When travelling with the London Underground I have several times noticed that the onboard passenger information system is set wrong, typically as if we are going in the opposite direction as what was announced on the station and where the train actually is heading.
The reaction among the passengers to this data quality flaw varies. Most people who seem to be frequent commuters don’t seem to bother but keeps calm and carries on. Tourists on the other hand get confused and immediately try to appoint the culprit among them who apparently got them on the wrong train.
As the information system keeps on announcing the next station as the one we just left everyone not being new passengers keeps calm and carries on in the opposite direction of the data presented.
Big data quality issues
The problem with wrong journey settings in data collection within public transportation has actually been a challenge I have worked with a lot.

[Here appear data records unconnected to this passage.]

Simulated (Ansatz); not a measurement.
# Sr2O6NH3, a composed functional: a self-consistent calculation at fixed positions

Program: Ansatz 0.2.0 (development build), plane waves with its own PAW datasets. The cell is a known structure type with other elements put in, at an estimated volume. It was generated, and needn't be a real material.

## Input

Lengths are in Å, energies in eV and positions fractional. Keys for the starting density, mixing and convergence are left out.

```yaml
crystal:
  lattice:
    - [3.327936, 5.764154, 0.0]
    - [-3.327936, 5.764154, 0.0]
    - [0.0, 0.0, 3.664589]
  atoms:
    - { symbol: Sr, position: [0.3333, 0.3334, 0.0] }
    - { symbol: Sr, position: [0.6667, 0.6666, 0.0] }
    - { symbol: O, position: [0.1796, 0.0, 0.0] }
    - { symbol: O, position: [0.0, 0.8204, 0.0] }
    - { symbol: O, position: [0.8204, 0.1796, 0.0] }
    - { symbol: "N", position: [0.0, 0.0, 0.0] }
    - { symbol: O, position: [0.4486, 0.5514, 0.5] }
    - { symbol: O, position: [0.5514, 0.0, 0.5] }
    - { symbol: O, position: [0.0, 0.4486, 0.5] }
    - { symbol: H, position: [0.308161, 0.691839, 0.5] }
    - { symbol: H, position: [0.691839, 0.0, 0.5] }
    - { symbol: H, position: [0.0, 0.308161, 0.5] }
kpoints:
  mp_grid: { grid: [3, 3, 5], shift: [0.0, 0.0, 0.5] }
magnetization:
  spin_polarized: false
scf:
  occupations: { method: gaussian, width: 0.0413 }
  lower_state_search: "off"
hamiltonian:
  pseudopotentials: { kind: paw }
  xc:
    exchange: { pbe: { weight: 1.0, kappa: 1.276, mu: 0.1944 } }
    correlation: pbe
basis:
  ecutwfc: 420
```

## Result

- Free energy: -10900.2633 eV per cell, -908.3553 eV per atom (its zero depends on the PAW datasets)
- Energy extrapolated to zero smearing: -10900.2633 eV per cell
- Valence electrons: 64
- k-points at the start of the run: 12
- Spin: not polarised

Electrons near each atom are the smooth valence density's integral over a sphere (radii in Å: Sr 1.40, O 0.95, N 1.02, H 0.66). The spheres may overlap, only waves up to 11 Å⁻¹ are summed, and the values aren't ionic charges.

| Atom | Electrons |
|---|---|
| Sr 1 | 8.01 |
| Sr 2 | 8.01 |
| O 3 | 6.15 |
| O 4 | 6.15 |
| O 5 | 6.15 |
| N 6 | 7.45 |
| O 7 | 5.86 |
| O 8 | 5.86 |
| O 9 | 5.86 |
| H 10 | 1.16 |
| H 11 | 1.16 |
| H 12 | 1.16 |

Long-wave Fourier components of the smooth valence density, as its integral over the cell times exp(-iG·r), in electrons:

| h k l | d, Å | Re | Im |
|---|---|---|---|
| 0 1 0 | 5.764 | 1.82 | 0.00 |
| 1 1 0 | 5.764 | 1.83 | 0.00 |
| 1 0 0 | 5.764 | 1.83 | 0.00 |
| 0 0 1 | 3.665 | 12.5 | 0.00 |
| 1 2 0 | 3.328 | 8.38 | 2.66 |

Besides confusing the passengers if presented on the onboard passenger information display and voicing, the data collection may also be corrupted leading to data quality issues when data is stored in a data warehouse or by other techniques in order to facilitate analysis of passenger travel patterns, how well the services applies to schedules and other reporting based on these big numbers of transaction data collected every day.
Aligning with master data
The challenge is to correctly join the transaction data with the right master data entities. A vehicle stop, and in some cases the passenger boarding and alighting, must be associated with the right product being a given journey on a given service according to a given time schedule.
Many other exploitations of big data shares the same basic data quality challenge. If we don’t get the transaction data joined correctly with the master data entities involved, any analysis and reporting may be going in the wrong direction.